Jerome J. Gassen, President and Chief Executive Officer of Ameriana
Bancorp (NASDAQ: ASBI), today announced the signing of a definitive
agreement to sell Ameriana Insurance Agency (“AIA”), a wholly owned
subsidiary, to Pfenninger, Claxton and Estelle Insurance Group of New
Castle, Indiana. The transaction value is $1,950,000 and is expected to
close in the fourth quarter of 2015. Consummation of the transaction is
subject to the satisfaction of various closing conditions, including,
among others, the receipt of all requisite consents and approvals.
Ameriana Bancorp is a bank holding company. Through its wholly owned
subsidiary, Ameriana Bank, the Company offers an extensive line of
banking services and provides a range of investments and securities
products through banking centers in the central Indiana area. Ameriana
Bank owns Ameriana Insurance Agency, a full-service insurance agency,
and Ameriana Financial Services, which offers securities and insurance
products through LPL Financial (Member FINRA/SIPC).

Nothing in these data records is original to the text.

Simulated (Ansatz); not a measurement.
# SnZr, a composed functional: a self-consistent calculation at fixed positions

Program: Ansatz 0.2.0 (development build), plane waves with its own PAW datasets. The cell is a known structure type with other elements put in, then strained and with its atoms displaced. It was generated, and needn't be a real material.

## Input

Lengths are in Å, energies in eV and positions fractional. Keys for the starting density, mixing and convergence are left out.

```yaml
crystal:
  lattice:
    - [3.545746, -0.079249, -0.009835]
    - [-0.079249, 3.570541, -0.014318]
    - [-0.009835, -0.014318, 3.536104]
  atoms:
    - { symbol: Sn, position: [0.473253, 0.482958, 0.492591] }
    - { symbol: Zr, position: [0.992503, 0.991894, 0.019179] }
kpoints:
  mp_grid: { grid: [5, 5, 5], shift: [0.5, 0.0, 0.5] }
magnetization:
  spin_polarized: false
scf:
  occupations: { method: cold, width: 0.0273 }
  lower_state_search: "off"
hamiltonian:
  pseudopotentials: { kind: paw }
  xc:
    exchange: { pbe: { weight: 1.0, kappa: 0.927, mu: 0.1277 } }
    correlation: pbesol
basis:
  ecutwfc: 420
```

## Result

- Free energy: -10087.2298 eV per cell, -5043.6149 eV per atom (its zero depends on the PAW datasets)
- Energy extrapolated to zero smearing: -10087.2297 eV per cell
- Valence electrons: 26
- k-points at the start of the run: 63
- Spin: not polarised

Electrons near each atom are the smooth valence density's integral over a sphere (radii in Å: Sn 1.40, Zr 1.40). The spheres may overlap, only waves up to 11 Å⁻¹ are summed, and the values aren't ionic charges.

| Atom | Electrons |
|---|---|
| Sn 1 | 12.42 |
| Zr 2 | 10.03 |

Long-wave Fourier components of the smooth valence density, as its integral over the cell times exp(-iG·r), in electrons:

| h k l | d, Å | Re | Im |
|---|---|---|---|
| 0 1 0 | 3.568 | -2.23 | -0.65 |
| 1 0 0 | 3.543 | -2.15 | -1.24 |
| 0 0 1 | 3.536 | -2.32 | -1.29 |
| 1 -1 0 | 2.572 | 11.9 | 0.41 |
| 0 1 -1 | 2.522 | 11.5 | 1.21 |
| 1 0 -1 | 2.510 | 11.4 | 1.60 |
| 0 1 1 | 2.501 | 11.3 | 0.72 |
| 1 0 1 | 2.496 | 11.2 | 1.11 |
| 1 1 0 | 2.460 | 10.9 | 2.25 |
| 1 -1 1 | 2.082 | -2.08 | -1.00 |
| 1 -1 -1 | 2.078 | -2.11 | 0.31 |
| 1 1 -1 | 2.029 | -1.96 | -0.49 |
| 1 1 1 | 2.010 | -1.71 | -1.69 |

This press release contains statements about the proposed sale of
Ameriana Insurance Agency and the impact on Ameriana Bancorp. These
statements are not historical facts and are considered forward-looking
within the meaning of the Private Securities Litigation Reform Act of
1995. Forward-looking statements are preceded by terms such as
"expects," "believes," "anticipates," "intends" and similar expressions.
Forward-looking statements are not guarantees of future performance.
These forward-looking statements include, but are not limited to,
statements relating to the expected timing and benefits of the proposed
sale of Ameriana Insurance Agency. These statements are based upon
current expectations, forecasts and assumptions that are subject to
risks, uncertainties and other factors that could cause actual outcomes
and results to differ materially from those indicated by these
forward-looking statements. These risks, uncertainties and other factors
include, but are not limited to, the satisfaction of various closing
conditions, including, among others, the receipt of all requisite
consents and approvals, and other rights of termination of the parties
set forth in the definitive agreement to sell Ameriana Insurance Agency.
The Company undertakes no obligation to update these forward-looking
statements to reflect events or circumstances after the date hereof or
to reflect the occurrence of unforeseen events, except as required under
the rules and regulations of the Securities and Exchange Commission.